In the last few years, Graph Databases have become increasingly popular to capture information out of unstructured documents, such as scientific publications and technical reports. The main concepts identified within the sentences of the documents are usually represented as nodes of the graph, while the relationships across concepts are represented as edges between nodes. Such graphs provide the unique capability of generating novel information by navigating along the relationships across the nodes. As an example, consider a geological formation that in one report is associated with a lithology while in another report it is associated to a geological age. With graph navigation, one can then retrieve the information of both the lithology and the geological age of that formation, even if no publication ever reported the two pieces of information together. In this sense, we can speak about Knowledge Graphs, capable of generating knowledge out of the original information.
The paper reports the joint effort by IBM and Eni to develop a fully configurable and flexible environment where Knowledge Graphs can be generated and navigated to exploit the knowledge embedded in geological papers and magazines. The nodes of the Knowledge Graph are created by using a number of Annotators, i.e. software that can automatically identify the relevant geological concepts within the paragraphs of the documents by exploiting a variety of algorithms, spanning from Natural Language Understanding, dictionaries and ontologies up to machine learning methods. The edges of the Knowledge Graphs are created by using a number of Relationship Aggregators, i.e. software that can automatically link to each other the concepts identified by the Annotators. Annotators and Aggregators can be graphically configured by the users in a "Data Flow", i.e. a processing pipeline that applies them in the desired order to generate the final Knowledge Graph.

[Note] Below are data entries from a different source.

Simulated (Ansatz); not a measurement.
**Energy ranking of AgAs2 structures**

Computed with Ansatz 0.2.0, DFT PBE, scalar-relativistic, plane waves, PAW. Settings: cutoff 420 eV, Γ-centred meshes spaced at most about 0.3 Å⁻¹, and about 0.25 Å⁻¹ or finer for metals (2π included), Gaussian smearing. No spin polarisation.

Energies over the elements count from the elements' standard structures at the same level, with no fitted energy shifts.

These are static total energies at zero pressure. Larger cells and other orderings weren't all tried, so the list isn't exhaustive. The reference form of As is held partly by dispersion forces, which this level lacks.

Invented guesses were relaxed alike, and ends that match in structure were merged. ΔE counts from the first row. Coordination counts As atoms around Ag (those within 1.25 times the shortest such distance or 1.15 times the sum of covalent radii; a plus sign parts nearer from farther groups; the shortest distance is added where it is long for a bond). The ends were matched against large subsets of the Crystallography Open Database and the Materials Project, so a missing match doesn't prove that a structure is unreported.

The powerful query engine of the Knowledge Graph allows to perform parallel traversal of the graph on top of an HPC architecture. The query can be designed graphically by specifying a workflow, i.e. a number of traversal steps across the graph. The paper shows a number of practical examples where complex geological queries are executed, such as retrieving the main information about the Petroleum System Events of a basin, e.g. the formations acting as source, seal, reservoir, together with their lithologies and geological ages.